#2838 HASN mkdsklsnode -b shared root nim resource not defined

2.7.3
closed
Norm Nott
7
2012-09-19
2012-05-14
Mark Perez
No

When running initial mkdsklsnode -b to multiple service nodes in an HA/SN environment, xcat does not succesfully create the shared root NIM object on all of the service nodes. There are a couple messages in the ouput of the command:
mkdsklsnode -V -S -b -i 71Ddskls_CSP5_1 compute,storage
that indicate the shared root is not defined on a service node:

Error: c250f12c10ap01: Missing required information for node 'c250f12c12ap29-hf0'.
Running command on c250f12c10ap01: /usr/sbin/lsnim -a location -Z 71Ddskls_CSP5_1_shared_root 2>/dev/null 2>&1
R unning command on c250f12c10ap01: /usr/bin/cp /etc/hosts /etc/.client_data/hosts.c250f12c12ap29-hf0 2>/dev/null 2>&1
Error: Could not copy /etc/hosts to /etc/.client_data/hosts.c250f12c12ap29-hf0.

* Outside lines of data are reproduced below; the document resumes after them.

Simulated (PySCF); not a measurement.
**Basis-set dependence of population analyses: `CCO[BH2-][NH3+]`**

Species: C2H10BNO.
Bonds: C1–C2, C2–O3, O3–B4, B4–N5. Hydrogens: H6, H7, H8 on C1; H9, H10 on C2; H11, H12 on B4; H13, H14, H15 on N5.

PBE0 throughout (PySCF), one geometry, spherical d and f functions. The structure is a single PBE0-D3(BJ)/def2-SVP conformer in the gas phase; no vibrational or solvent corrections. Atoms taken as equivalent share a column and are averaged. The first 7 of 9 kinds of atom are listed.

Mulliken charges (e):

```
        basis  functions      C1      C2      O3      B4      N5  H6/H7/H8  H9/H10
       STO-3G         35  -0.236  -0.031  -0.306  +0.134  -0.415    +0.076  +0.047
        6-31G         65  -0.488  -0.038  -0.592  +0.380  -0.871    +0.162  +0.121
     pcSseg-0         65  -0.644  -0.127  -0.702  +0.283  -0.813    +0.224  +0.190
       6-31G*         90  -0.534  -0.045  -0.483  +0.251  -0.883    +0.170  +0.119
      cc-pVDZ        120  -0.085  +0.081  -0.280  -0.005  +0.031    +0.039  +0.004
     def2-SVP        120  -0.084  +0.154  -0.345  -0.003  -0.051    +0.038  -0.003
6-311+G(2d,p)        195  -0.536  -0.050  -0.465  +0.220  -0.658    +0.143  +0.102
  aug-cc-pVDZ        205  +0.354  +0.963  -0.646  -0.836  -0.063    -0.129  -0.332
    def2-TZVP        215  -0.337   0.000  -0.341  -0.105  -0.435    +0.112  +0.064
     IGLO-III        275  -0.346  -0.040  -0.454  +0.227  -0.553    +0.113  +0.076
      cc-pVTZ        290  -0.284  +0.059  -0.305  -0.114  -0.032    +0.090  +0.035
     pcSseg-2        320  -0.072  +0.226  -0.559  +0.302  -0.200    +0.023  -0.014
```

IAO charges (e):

At completion of command, lsnim on the shared root object does not return information on the complaining service node.

xdsh service lsnim | grep shared
Verify the new shared root is defined on all service nodes.

Work around is to run the command to a nodegroup that targets each service node one at time. After the first run, subseuent runs can use the "-k" option to speed the process up:

nodels service
c250f12c10ap01
c250f12c12ap01
mkdsklsnode -V -S -b -i 71Ddskls_CSP5_1 SN0group
mkdsklsnode -k -V -S -b -i 71Ddskls_CSP5_1 SN12group

Discussion

  • Norm Nott
    Norm Nott
    2012-05-21

    added locking

     
  • Norm Nott
    Norm Nott
    2012-05-23

    This is most likely due to a timing issue between the two SNs.

    The locking code that was added is not quite right and will be fixed.

     
  • Norm Nott
    Norm Nott
    2012-05-24

    Done

    file: aixinstall.pm

    2.7.2 - r12922.
    2.8 - r12923

     
  • yan feng han
    yan feng han
    2012-06-02

    Hi, I recreated this defect on f12 today, the shared_root on one SN - c250f12c12ap01 wasn't created after mkdsklsnode -b command for all compute nodes, the command was:

    mkdsklsnode -V -S -b -i 71Ddskls_CSP5_MCR3 compute configdump=selective 2>&1 | tee /tmp/mkdsklsnode.compute.b.out &

    the error logs from /tmp/mkdsklsnode.compute.b.out were:

    Error: c250f12c12ap01: Could not initialize NIM client named 'c250f12c06ap05-hf0'.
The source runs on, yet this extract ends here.